The classroom model seems to presuppose a certain trust in the teachers who are responsible for your children. This goes beyond safety and socialization. Children spend at least as much time around teachers as they do around parents and the psychological/emotional states of those teachers have a direct impact on their students whether they want it to or not. Similarly, the faculty culture of a school serves as a model for the social culture of the students again, even if unconsciously. It is not wise to harass and pressure teachers to the point of bitterness and breakdown, this has a direct, adverse affect on the health of the child.

Patrick's picture

Children spend at least as much time around teachers as parents and the emotional state of those teachers have a direct impact on those children. Likewise, the social culture of the faculty acts as a model to the children's social culture. Harassing teachers to the point of bitterness and breakdown and politicizing schools to the point of backbiting and power-plays has a direct effect on the values and welfare of children. You wouldn't distract and verbally assault a pilot as he's landing your plane, why would you want to do that to a teacher as he/she is educating your child?

Elizabeth Barba's picture

I must say i think i agree with this article but i also think it would be great to have more parents like this. better an obnoxious parent than an absent parent. i rather have a parent that wants to be involved than one who doesnt care much about the happennings of their child school or class.

Gloria Mitchell's picture
Gloria Mitchell
English teacher

Well, hey, now. As an involved parent, I've been crusading to win support from other parents, community members and school board members for project-based learning, social and emotional learning, collaborative and experiential learning, and other education innovations championed by Edutopia. I want great schools for all kids, not just my own, and I feel I'm supporting teachers when I defend their efforts to develop children's creativity and critical thinking skills. I always try to be respectful of my children's teachers' decisions, even when they might differ from what I would do.

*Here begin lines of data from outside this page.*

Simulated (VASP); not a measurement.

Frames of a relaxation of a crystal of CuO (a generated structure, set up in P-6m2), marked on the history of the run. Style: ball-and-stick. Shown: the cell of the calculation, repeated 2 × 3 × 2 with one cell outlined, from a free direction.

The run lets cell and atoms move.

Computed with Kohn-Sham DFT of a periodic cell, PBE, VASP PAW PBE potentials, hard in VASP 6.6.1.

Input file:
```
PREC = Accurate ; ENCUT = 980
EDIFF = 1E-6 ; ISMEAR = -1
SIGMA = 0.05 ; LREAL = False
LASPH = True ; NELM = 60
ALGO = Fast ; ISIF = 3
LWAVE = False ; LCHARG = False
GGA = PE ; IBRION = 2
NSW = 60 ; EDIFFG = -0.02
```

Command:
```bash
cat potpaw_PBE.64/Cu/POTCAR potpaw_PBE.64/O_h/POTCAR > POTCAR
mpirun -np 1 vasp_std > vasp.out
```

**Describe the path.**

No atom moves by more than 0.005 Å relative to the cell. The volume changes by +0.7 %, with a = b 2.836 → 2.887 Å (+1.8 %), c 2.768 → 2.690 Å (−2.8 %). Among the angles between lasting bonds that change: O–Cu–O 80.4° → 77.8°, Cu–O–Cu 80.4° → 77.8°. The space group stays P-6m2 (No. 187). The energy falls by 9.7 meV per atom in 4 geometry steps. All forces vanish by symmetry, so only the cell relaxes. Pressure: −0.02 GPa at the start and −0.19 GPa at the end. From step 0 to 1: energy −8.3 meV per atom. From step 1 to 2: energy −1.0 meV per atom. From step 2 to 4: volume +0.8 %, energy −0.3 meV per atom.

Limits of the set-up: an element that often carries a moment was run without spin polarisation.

So many articles and discussion threads on this site have asked how to involve parents more in their children's education and engage them in fostering better schools (as these parents did: http://www.edutopia.org/parents-activism-urban-public-schools), and yet many of the comments on this article seem to be asking how to get parents to go away and leave education to the professionals. What's a parent to do?

Eric Zeissig's picture

Great article, but I must say, as frustrating as it may be at times, we should be thankful for the parents that challenge us. Okay, I admit, I am a GenX'er, so I get it. So you might understand why I too would rather have a parent who is involved (even if that seems like too much) in their child's education than one that isn't. Sometimes we get stuck in our ways, not necessarily keeping up with the times. Working with such parents forces us to think out of the box, helping us come up with ways to keep instruction from getting stale, and modify or methods so that we can better meet the needs of all children.

As the article mentions, we should have certain non-negotiables, but beyond those there is no reason you shouldn't take a moment to listen and collaborate with parents. In my experience, a parent gets nasty because they think there is no one listening or doing anything about their problem. We should take time at every meeting (be it IEP meeting, parent conference, etc.) to thank parents for their participation. You might get a suspicious look or comment from the more outspoken ones, but it's important to let them to know that their input is truly valued.

Isn't collaborative problem-solving one of the behaviors we are trying to model for our students anyway?

Melinda Cameron's picture
Melinda Cameron
Elementary Gen/Sp Ed. Certified

I'm almost certain MOST (or even better yet) ALL of Gen X does not live life under the impression they are "Entitled" or that "The World Owes Them" for their terrible childhood. It's actually quite the opposite in my opinion. I am a Gen Xer and I am 100% certain my childhood taught me more than it should have but I feel fortunate today. It took some time all the way into my college years but finally I realized I was meant to grow stronger and wiser (Even though my mother died when I was 4 and my father dying before I was 10). I have respect for those who face difficult times. But my respect is MORE for those who (eventually) realize they can become a better person through their struggles. I LOVE who I am today and by no means do I feel "the world owes me" (Gen Xers are tough and I never met anyonne who regrets learning all that we had to ). The main purpose of this article (and please correct me if I'm wrong) was to bring awareness of what types of parents evolved from Gen X so teachers could be more effective at building strong parent/teacher/student relations. The best teachers are the ones who take the time to really UNDERSTAND their student's needs and strengths based on many aspects (surely we all know that). The author did a great job to define Generation X based on facts and statistics. To me it was quite clear that she was trying to EXPLAIN why Gen X parents are the way they are today so we can then better understand our students. Yes, GEN X might have some issues but (come on people) who doesn't. Peace

Joseph Burke's picture
Joseph Burke
Senior Agriscience major, future teacher!

My mother is a Gen-Xer and she definitely did many of the things that are mentioned in the article but I am incredibly appreciative of that. In the 3rd grade I had a teacher that said because of my dyslexia I would be lucky if I could get a job flipping burgers at McDonald's. She didn't stand for it and I later found out she would mail all of my successes to the teacher and still does to this day. In a year I will have a classroom of my own and I hope that all of my parents are that interested and absorbed in their child's education. It seems like a challenge that works best for developing their children, bring it on!